LAXMANPUR BATHE (BIHAR): On Wednesday night, Baudh Paswan kept tossing and turning in bed, his appetite and sleep gone.

"I feel they will come back again," he murmured. As they did on the night of December 1, 1997 and began a killing spree. Armed with firearms and swords, members of the Ranvir Sena, militia of the Bhumihar landlords, slaughtered 58 Dalits, including 27 women and 16 children.

On Wednesday, the Patna High Court acquitted all the 26 accused, setting aside the lower court's verdict that awarded the death sentence to 16 and life imprisonment to the other 10.

"I do not have the strength to fight anymore. After 58 murders, no one is guilty. The courts are theirs, the government is theirs, the lathi [the baton of power] is theirs. The poor have nothing. This is injustice," Paswan said, hobbling around on his walking stick. He lost seven of his family members. Some more died later, of grief.

The sense of victory felt by the Dalit hamlet after the conviction by the trial court has vanished. Now there lurks a threat. Will the doors be broken open again? Will the houses be invaded?

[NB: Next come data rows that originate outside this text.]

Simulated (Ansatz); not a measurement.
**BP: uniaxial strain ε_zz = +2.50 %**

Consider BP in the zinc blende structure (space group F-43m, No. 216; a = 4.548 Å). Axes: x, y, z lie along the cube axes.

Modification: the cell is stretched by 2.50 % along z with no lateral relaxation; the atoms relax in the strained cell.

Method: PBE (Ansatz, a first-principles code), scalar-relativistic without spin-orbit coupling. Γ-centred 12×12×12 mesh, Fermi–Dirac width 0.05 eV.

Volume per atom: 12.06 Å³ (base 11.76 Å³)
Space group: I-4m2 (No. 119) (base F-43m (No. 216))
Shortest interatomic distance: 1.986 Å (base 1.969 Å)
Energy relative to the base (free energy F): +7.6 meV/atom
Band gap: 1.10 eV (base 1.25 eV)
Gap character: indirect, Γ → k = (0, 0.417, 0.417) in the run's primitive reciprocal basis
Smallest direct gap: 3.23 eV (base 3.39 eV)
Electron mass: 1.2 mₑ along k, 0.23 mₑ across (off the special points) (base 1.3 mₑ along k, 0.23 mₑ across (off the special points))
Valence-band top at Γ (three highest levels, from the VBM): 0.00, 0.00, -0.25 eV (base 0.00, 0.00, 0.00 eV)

Haunted by this fear, Sunaina Devi breaks down. "Jiska ghar me itna parivar mara hai vo kaise himmat rakhega? [How will the family that has lost so many members find strength?] So many were killed and nothing happened. Now, they [the upper caste] are threatening us, saying they would barge into our houses and beat us with sticks as nothing has happened to them. Since yesterday, sweets have been distributed in the upper caste quarters and firecrackers have gone off. The High Court let them off and left us trapped. We have lost all hope."

House after house shares her unease. "The whole country knows who killed those 58 people. Only the courts don't know," said Pramila Devi, who lost three women relatives. "Last night, they staged celebrations. They are free now. But we have to think whether we will survive."

Laxmanpur Bathe is 100 km from Patna, on the banks of the Sone. As in any other village, there are upper caste quarters of Rajputs and Bhumihars and the Dalit hamlet comprising the lower castes of Mallah, Paswan, Ravidas and Rajvanshi. After the massacre, the hamlet got pucca brick houses from the government. But some of the mud huts with broken doors still stand, testifying to the violence.

Laxman Rajvanshi is a survivor and eyewitness who testified in court. "Give us justice or drown us," he said.

Asked about the High Court's observation that witnesses were unreliable, he said: "How could I not have recognised them? We stay in the same village and I see them about 10 times a day! We worked on their fields. We had no inkling of this attack, otherwise we would have been alert. The Nitish Kumar government is hand in glove with the feudal elements. He slotted us into the Mahadalit category, collected our votes and then cut our throats."

Another eyewitness, Ram Ugraharajbanshi, said the assailants divided themselves into two groups. One was a killing squad of 35 persons and the other, of 80 men, stood guard. "The armed men had their mouths covered with handkerchiefs. But, of course, we were familiar with their voices."

The massacre was one in a series of brutal caste killings that marked the 1990s in Bihar.

In the backdrop of a peasant struggle, the late Brahmeshwar Singh Mukhiya rallied the land-owning Bhumihars under the banner of Ranvir Sena.

Violent and brutal confrontations between the Sena and the Communist Party of India (Marxist-Leninist) were the order of the day.

"Innocent"

"But in this village, there had never been any dispute. The Ranvir Sena came wading through the Sone from Bhojpur and attacked the hamlet. And we got trapped in a caste issue," said Nageshwar Sharma, brother of the acquitted accused Shatrughan Singh.

"We are happy that the truth has come out," said Shambhunarayan Singh, brother of Dharichand Singh. Asked whether Dalits worked on the fields, he said: "Now they do not; they have become rich and we have become poor." The key question everyone asks is that if the 26 people did not kill, who did? "That's the main secret," said Alok Kumar Singh, a family member of three of the accused.

On Thursday, Advocate-General Lalit Kishore said the government decided to file an appeal in the Supreme Court against the High Court's verdict.

The talk of justice and evidence confuses Parvati Devi. "Injustice has been done," she said. "Do you need another massacre for proof? Why did they kill little children? What had they done? Our little Anita was only one. Her head got ripped off and bits of her head had to be swept off the floor."

Among the victims were eight pregnant women. The Mukhiya justified this, saying Maoists had to be killed in their wombs. Rashmi Devi was also pregnant then. She hid herself in a grain sack. But "I was so scared that I was delivered of a stillborn baby," she said.